Anonymous wrote:For those that are (or know) adult siblings who are not close, how are their relationships with their parents?
The adult families I know, it's not just the siblings who aren't close, it's the whole family. And, from what I've seen, it's because the parents weren't particularly emotive with their feelings, which left the kids being that way too.
I've never met a family where all the adult siblings have a great relationship with their parents, yet the siblings do not with each other. Except for some sort of major incident that tears them apart later, like lending a brother money that never gets returned or something like that that causes an immediate problem.

Anonymous wrote:I dunno--I don't like thinking of siblings as something you give your child. I have a sibling, but my parents didn't have him because they wanted me to have a sibling, but because they wanted another child and felt they could care for one. Frankly, I would have been perfectly happy as an only child. You never know if your kids will get along or not.
My brother and I were playmates when we were younger, but now we're not close and we have basically nothing in common. He has ASD and some other issues and I will probably have to take care of him to one degree or another for the rest of his life. I was a good kid--did well in school, no behavior issues, but I was frustrated growing up because his issues took up so much of my parents' attention and time. They were constantly looking for activities or things to help him, and he would get things that I really wanted (that he didn't want or appreciate) like music lessons.
We now have one child and while my husband would theoretically like to have more (he is one of four) I don't think it's in the cards for us for a variety of reasons. But I don't think my child is deprived--we'll have to make more of an effort to facilitate friendships and social stuff, but she's an outgoing little kid and I think she'll be fine. And I feel like our family is whole, not incomplete. She fills my heart, and our little family is a blessing to me. Why would I focus on what I don't have instead of the amazing little girl I do have?

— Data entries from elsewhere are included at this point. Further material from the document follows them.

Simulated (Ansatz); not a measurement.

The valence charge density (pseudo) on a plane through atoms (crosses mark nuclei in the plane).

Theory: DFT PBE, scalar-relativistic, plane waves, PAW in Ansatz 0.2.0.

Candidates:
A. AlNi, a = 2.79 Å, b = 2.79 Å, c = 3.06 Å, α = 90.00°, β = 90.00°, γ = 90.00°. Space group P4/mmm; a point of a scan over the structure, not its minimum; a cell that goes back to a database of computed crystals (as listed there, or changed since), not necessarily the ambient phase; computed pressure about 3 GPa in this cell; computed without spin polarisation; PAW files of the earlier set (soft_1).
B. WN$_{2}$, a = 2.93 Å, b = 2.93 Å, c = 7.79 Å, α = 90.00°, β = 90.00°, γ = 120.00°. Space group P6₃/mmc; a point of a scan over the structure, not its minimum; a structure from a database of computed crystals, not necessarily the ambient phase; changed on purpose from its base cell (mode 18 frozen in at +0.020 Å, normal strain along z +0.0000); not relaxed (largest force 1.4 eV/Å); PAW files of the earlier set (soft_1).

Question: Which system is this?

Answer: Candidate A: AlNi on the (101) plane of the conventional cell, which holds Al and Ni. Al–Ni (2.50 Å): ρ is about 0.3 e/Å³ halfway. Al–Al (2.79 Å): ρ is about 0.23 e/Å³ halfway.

Anonymous wrote:It hit me hard one day when I took my one-year-old to the park, and there was only one other kid there, a boy about 6 or 7 years old, and the mom was sitting on the bench reading a book, while the boy played by himself. I suddenly realized that will likely be my kid: no built-in playmates.
Then again, my brother was 6 years older than me, so we didn't play together very often. I remember some lonely days, but I also remember playing with friends almost every single day. But, yeah, I feel sad about it a lot.